I recently ran a pair of two-day workshops on marketing performance measurement. My students had a variety of goals, but the two major ones they mentioned were the toughest issues in marketing: how to allocate resources across different channels and how to measure the impact of marketing on brand value.
Both questions have standard answers. Channel allocation is handled by marketing mix models, which analyze historical data to determine the relative impact of different types of spending. Brand value is measured by assessing the important customer attitudes in a given market and how a particular brand matches those attitudes.
Yet, despite my typically eloquent and detailed explanations, my students found these answers unsatisfactory. Cost was one obstacle for most of them; lack of data was another. They really wanted something simpler.

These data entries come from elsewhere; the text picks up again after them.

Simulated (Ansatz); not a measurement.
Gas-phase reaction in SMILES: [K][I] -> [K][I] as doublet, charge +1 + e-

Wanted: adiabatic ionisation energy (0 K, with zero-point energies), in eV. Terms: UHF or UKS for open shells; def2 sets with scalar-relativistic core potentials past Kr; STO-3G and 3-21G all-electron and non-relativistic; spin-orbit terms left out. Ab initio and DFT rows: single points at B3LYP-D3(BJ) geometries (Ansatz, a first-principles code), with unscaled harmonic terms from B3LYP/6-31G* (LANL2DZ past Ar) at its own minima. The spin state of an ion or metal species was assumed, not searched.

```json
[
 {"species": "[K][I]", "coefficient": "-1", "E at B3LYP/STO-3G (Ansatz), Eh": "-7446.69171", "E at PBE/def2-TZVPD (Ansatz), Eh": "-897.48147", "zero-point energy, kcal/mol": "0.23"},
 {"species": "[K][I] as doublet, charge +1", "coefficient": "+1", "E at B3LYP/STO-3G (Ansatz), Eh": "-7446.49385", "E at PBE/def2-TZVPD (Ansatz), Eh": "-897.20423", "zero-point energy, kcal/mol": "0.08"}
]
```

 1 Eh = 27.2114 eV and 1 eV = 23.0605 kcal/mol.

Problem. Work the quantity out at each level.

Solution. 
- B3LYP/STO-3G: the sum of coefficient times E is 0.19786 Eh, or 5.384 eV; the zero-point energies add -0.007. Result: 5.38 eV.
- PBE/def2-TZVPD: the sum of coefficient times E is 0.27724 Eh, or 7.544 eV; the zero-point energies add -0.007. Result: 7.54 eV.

I’d love to report I gave it to them, but I couldn't. I had researched these topics thoroughly as preparation for the workshops and hadn’t found any alternatives to the standard approaches; further research since then still hasn’t turned up anything else of substance. Channel allocation and brand value are inherently complex and there just are no simple ways to measure them.
The best I could suggest was to use proxy data when a thorough analysis is not possible due to cost or data constraints. For channel allocation, the proxy might be incremental return on investment by channel: switching funds from low ROI to high ROI channels doesn’t really measure the impact of the change in marketing mix, but it should lead to an improvement in the average level of performance. Similarly, surveys to measure changes in customer attitudes toward a brand don’t yield a financial measure of brand value, but do show whether it is improving or getting worse. Some compromise is unavoidable here: companies not willing or able to invest in a rigorous solution must accept that their answers will be imprecise.
This round of answers was little better received than the first. Even ROI and customer attitudes are not always available, and they are particularly hard to measure in multi-channel environments where the result of a particular marketing effort cannot easily be isolated. You can try still simpler measures, such as spending or responses for channel performance or market share for brand value. But these are so far removed from the original question that it’s difficult to present them as meaningful answers.
The other approach I suggested was testing. The goal here is to manufacture data where none exists, thereby creating something to measure. This turned out to be a key concept throughout the performance measurement discussions. Testing also shows that marketers are at least doing something rigorous, thereby helping satisfy critics who feel marketing investments are totally arbitrary. Of course, this is a political rather than analytical approach, but politics are important. The final benefit of testing is it gives a platform for continuous improvement: even though you may not know the absolute value of any particular marketing effort, a test tells whether one option or another is relatively superior. Over time, this allows a measurable gain in results compared with the original levels. Eventually it may provide benchmarks to compare different marketing efforts against each other, helping with both channel allocation and brand value as well.
Even testing isn’t always possible, as my students were quick to point out. My answer at that point was simply that you have to seek situations where you can test: for example, Web efforts are often more measurable than conventional channels. Web results may not mirror results in other channels, because Web customers may themselves be very different from the rest of the world. But this again gets back to the issue of doing the best with the resources at hand: some information is better than none, so long as you keep in mind the limits of what you’re working with.
I also suggested that testing is more possible than marketers sometimes think, if they really make testing a priority. This means selecting channels in part on the basis of whether testing is possible; designing programs so testing is built in; and investing more heavily in test activities themselves (such as incentives for survey participants). This approach may ultimately lead to a bias in favor of testable channels—something that seems excessive at first: you wouldn’t want to discard an effective channel simply because you couldn’t test it. But it makes some sense if you realize that testable channels can be improved continuously, while results in untestable channels are likely to stagnate. Given this dynamic, testable channels will sooner or later become more productive than untestable channels. This holds even if the testable channels are less efficient at the start.
I offered all these considerations to my students, and may have seen a few lightbulbs switch on. It was hard to tell: by the time we had gotten this far into the discussion, everyone was fairly tired. But I think it’s ultimately the best advice I could have given them: focus on testing and measuring what you can, and make the best use possible of the resulting knowledge. It may not directly answer your immediate questions, but you will learn how to make the most effective use of your marketing resources, and that’s the goal you are ultimately pursuing.